Monday, September 12, 2016

Stryker v. Zimmer: Federal Circuit Remands for Consideration of Enhanced Damages

Opinion by Chief Judge Prost, joined by Judges Newman and Hughes, hereStryker v. Zimmer was one of two cases (the other was Halo v. Pulse) in which the Supreme Court granted cert to determine the appropriate standard for awarding enhanced damages under section 284 of the U.S. Patent Act.  For my blog post on the Supreme Court's June 13 decision, see here.  For my post on the Federal Circuit's decision on remand in Halo v. Pulse, see here.  As in that case, the Federal Circuit reads Halo as supporting the proposition that subjective willfulness alone may result in a damages enhancement.   Note also the panel's statement, however, that just because the defendant is found to have willfully infringed doesn't necessarily mean the case is "exceptional" for purposes of awarding attorneys' fees (pp. 18-20):
After taking into consideration the circumstances of a particular case, a court may exercise its  discretion and award enhanced damages under 35 U.S.C. § 284. Halo Elecs., Inc., 136 S. Ct. at 1933. “[H]owever, such punishment should generally be reserved for egregious cases typified by willful misconduct.” Id. at 1934.

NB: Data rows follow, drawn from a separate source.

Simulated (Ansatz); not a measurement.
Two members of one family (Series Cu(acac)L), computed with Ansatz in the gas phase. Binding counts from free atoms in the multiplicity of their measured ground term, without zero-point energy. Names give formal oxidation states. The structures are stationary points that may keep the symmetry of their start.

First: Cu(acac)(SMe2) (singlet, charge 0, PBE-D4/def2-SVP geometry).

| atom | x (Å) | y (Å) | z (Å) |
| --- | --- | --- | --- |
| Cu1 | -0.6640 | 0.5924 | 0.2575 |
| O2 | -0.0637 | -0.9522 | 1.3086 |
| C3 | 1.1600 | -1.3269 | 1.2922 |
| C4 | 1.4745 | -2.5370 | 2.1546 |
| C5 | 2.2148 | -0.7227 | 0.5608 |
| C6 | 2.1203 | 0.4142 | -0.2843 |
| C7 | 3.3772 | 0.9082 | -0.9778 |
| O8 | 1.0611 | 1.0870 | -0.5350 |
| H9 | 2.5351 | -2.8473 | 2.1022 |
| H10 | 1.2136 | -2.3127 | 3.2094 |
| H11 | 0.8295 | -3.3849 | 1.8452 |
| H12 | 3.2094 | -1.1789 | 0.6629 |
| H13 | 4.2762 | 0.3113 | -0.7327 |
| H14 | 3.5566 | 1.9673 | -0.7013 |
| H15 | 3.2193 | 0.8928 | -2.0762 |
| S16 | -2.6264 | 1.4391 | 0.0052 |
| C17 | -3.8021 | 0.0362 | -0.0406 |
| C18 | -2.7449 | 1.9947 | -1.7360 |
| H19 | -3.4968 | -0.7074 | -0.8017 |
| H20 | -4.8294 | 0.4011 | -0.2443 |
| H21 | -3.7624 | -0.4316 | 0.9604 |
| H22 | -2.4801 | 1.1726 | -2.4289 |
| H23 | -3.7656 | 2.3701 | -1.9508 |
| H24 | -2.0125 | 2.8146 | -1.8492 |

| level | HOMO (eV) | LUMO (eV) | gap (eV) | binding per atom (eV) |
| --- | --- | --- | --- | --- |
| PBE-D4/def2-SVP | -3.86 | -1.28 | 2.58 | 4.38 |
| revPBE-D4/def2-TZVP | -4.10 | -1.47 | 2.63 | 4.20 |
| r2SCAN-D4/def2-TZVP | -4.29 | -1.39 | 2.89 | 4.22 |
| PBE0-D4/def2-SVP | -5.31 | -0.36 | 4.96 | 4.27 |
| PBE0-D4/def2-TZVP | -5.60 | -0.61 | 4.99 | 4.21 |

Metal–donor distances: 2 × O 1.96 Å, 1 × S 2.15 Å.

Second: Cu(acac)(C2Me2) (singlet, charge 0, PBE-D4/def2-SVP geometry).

In making its willfulness determination, the district court applied the standard we had previously articulated in Seagate, which required a patentee to establish, by clear and convincing evidence, both that there was an objectively high likelihood that the accused infringer’s actions constituted patent infringement, and that the risk was “either known or so obvious that it should have been known to the accused infringer.” See 497 F.3d at 1371. The Supreme Court rejected this approach and explained that “[t]he subjective willfulness of a patent infringer, intentional or knowing, may warrant enhanced damages, without regard to whether his infringement was objectively reckless.” Halo Elecs., Inc., 136 S. Ct. at 1932. The Supreme Court also rejected the use of a clear and convincing standard in favor of a preponderance of the evidence standard. Id. at 1934.
On appeal, Zimmer did not appeal the jury’s finding of subjective willfulness under the Seagate test. On the record in this case, willful misconduct is sufficiently established by the jury’s finding. The jury made its determination under the clear and convincing evidence standard, which is a higher standard than is now necessary. We therefore affirm the jury’s finding of willful infringement.
In doing so, we think the best course is to vacate the award of enhanced damages and remand to the district court for consideration of this issue. As Halo makes clear, the decision to enhance damages is a discretionary one that the district court should make based on the circumstances of the case, “in light of the longstanding considerations . . . as having guided both Congress and the courts.” Id. at 1934. Thus, it is for the district court to determine whether, in its discretion, enhancement is appropriate here. We therefore vacate the district court’s award of enhanced damages and remand to the district court so that it may exercise its discretion. . . .
The district court’s award of attorneys’ fees was based solely on its determination that Zimmer was liable of willful infringement. Though we uphold the district court’s willfulness determination, it does not necessarily follow that the case is exceptional. As with the determination of whether enhanced damages are appropriate, “[d]istrict courts may determine whether a case is ‘exceptional’ in the case-by-case exercise of their discretion, considering the totality of the circumstances.” Octane Fitness, LLC v. ICON Health & Fitness, Inc., 134 S. Ct. 1749, 1756 (2014). Because there exist further allegations of litigation misconduct in this case and because the standard for finding an exceptional case has changed since the district court issued its ruling regarding attorneys’ fees, we also remand this issue for further consideration by the district court.
Earlier in the opinion (p.6), the Court reiterated that the defendant's invalidity and noninfringement arguments were "not unreasonable."  Perhaps this will affect the district court's decision whether to enhance damages (and if so by how much), and whether to award fees?